As we can see, Qatar and Saudi Arabia had good reasons for reconciliation, whereas other states - first and foremost the United Arab Emirates - entered into the agreement more reluctantly. A lasting "cold" peace may be the result, in which there will be winners and losers.
The biggest winners at the end of the Qatari blockade are the Arab monarchies such as Jordan and Morocco. They will no longer be preoccupied with taking sides after three and a half years of diplomatic gymnastics aimed at maintaining good relations not only with Qatar but also with the United Arab Emirates and Saudi Arabia. It will be interesting to analyze their future foreign policy moves, although Abu Dhabi’s influence will undoubtedly remain strong in both Amman and Rabat.

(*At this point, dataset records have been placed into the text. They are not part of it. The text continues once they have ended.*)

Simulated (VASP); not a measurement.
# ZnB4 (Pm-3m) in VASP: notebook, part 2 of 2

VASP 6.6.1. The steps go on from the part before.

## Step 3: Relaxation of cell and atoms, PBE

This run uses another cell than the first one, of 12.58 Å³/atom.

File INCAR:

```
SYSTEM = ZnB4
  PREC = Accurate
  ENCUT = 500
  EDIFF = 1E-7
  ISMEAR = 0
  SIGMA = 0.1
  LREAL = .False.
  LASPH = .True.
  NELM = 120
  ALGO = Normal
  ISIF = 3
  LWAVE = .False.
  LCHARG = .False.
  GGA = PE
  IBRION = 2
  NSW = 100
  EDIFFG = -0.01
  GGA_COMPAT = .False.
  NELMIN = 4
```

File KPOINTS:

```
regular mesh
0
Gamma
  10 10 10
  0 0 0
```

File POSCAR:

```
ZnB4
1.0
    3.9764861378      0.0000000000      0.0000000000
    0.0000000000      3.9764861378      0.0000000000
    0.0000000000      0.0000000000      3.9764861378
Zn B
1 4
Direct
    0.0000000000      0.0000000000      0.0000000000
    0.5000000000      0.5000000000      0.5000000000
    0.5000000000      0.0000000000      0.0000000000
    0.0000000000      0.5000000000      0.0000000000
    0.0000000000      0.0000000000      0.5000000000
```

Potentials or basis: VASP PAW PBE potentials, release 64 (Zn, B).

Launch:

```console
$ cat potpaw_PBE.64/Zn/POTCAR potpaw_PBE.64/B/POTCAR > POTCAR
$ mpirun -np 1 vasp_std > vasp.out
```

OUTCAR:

Egypt, whose relations with Qatar have been frozen since July 2013, will remain cautious about what it considers to be Qatari "interference" in their internal affairs, particularly Qatar’s links with the Muslim Brotherhood and its role in the Libyan conflict. Overall, however, the agreement serves as excellent news for Cairo. Egypt, along with Saudi Arabia, wants to restore its image in the eyes of the new American administration while continuing to work towards securing important reconstruction contracts - as well as further, more substantial economic deals - with Qatar. It now has free rein to play both sides of the divide, as demonstrated with the inauguration of a palace belonging to a Qatari hotel group in Cairo, in the presence of the Qatari Finance Minister, the day after the signing of the Al Ula Agreement. However, Sisi will have to spare his ally the UAE, and his absence at Al Ula was certainly a useful precaution in this regard.
For "mediating" Kuwait and "neutral" Oman, who refused to align themselves with Saudi Arabia in 2017, the diplomatic de-escalation that occurred on January 5 presents the opportunity for an invaluable détente. Both states have seen a new generation of leaders come to power in 2020; it will be interesting to observe their attitude in the coming months, especially over the war in Yemen. Will the Sultanate of Oman more cautiously challenge the Sunni leaders now that Qatar has lost its status as the region’s scarecrow, or will it be reassured by the failure of the blockade?
Further out, Turkey and Pakistan will benefit from the reconciliation process both politically and economically. Ankara and Islamabad will be expected to contribute towards the implementation of a stronger Iranian containment strategy. However, it remains to be seen whether Doha will be amenable and diligent to facilitating a dialogue between Erdogan and MBS.
The United Arab Emirates, who would have been happy with the post-2017 status quo continuing for years to come, are clear losers of the diplomatic move. The relationship between MBS and MBZ will certainly be put to the test, and the recent normalization of relations with Israel is therefore particularly welcome in balancing the regional strength of Abu Dhabi’s allies.
Meanwhile, Iran is the biggest loser of all. The reopening of Saudi airspace to Qatari flights means losing the $100 million a year windfall that the Emirate was paying Tehran for overflights of its airspace. Even if the nations of the Gulf remain without a unified strategy towards Iran, as we have discussed, these signs of a détente will not work in Iran’s favor in the immediate future.
Finally, as a natural counterpart of the deal, Qatar will need to be less critical of Saudi policy in Yemen. Now compelled to provide signs of friendship to its new Saudi "best enemy", it will nonetheless stand alongside Kuwait and Oman in calling for an end to hostilities. Yemen, after all, remains the great loser of any geopolitical reconfigurations in the Gulf, even in times of relative warmth.